After 10 years, it finally happened

How I became the ‘Mean Dad’

It looks like I’ve become the Mean Dad.

I’ve always said I didn’t want to be that overbearing guy who forced his kid into an extracurricular activity she may not want to take part in. But recently our family came to a crossroads where mom and dad had to be the heavy.

In short, there’s going to be violin music around our house for a little while longer, anyway.

Music has always been an important part of our family life. Since my daughter was born 10 years ago, there’s always been some kind of racket going on in the house. It’s been me thumping away on my Fender Precision bass, rattling the windows with an incredible lack of innate funk, or frightening my then-toddler (and displeasing my wife and probably most of Rockingham County) with the cacophonous howl of Great Highland Bagpipes. I won’t even go into detail about my tragic banjo experiment.
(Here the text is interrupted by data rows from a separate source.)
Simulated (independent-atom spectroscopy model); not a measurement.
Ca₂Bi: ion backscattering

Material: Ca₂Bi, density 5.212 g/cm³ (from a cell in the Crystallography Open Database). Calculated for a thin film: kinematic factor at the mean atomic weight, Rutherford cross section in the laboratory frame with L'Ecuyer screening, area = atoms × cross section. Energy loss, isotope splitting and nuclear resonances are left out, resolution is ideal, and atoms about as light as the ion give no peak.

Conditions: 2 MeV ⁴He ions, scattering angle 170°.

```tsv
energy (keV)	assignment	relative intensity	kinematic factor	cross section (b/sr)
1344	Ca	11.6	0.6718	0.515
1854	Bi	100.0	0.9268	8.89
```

So it was no surprise that my daughter wanted to try playing a musical instrument when she got into school. She came home from school one day and said she wanted to play violin.

I thought this was a great idea. I’m a big Irish music fan, so I had visions of her effortlessly bowing through “The Parting Glass” while I put some peat on the fire and her mother mended fishing sweaters.

But because this is 2013 New Hampshire and not 1800s Galway, that was rather silly. Especially since it evidently takes a while to get good at the violin.

That’s where Mean Dad comes in.

At first she’d spend 15 minutes every other night sawing away on a tiny violin fitted to her petite stature. A year later she played “Boil ’em Cabbage Down” with her friend Michael at the summer rec talent show. This past Christmas she played a solo at the school’s holiday concert that blew us away.

Then the unexpected bombshell from the back seat of the car one night on the way home from hockey practice: “Daddy, I don’t like practicing violin anymore.”

I could see the cliché playing out in front of me: I’d yell at her, telling her to get back to her music while her friends played just outside the window. The main problem with that scenario though was that I rarely yell about anything except the Bruins.

I didn’t really have an immediate answer, so we talked about it for a while. It seems that intense, 45-minute practice sessions were really wearing her down and taking the fun out of it. She was playing Bach minuets over and over again for nearly an hour every night. She didn’t really want to quit, she was just starting to really hate practice.

Mean Dad told her that since she committed to playing, she’d have to see it through the end of this year at least. I told her I’d heard the same story a million times – friends who started an instrument as a child, gave it up, and regretted it as an adult. So Mean Dad decided that continuing would be a good idea regardless. We needed to figure something out.

After a very reasonable back-and-forth, some schedule changes and a few concessions on Mean Dad’s part, we’ve come to a happy resolution. We’ve broken her practice times up into smaller, more easily digestible parts, and we’ll often hear Coldplay or Taylor Swift tunes mixed in with her violin homework. It’s certainly made practice time a lot less stressful.

And when she Googled the sheet music for “The Parting Glass” recently and whipped through it perfectly the first time, I had to feel like being Mean Dad wasn’t so bad after all.

Bill Burke is a writer who lives in southern New Hampshire with his wife and musically inclined daughter – both of whom vetoed any further attempts at bagpipe lessons.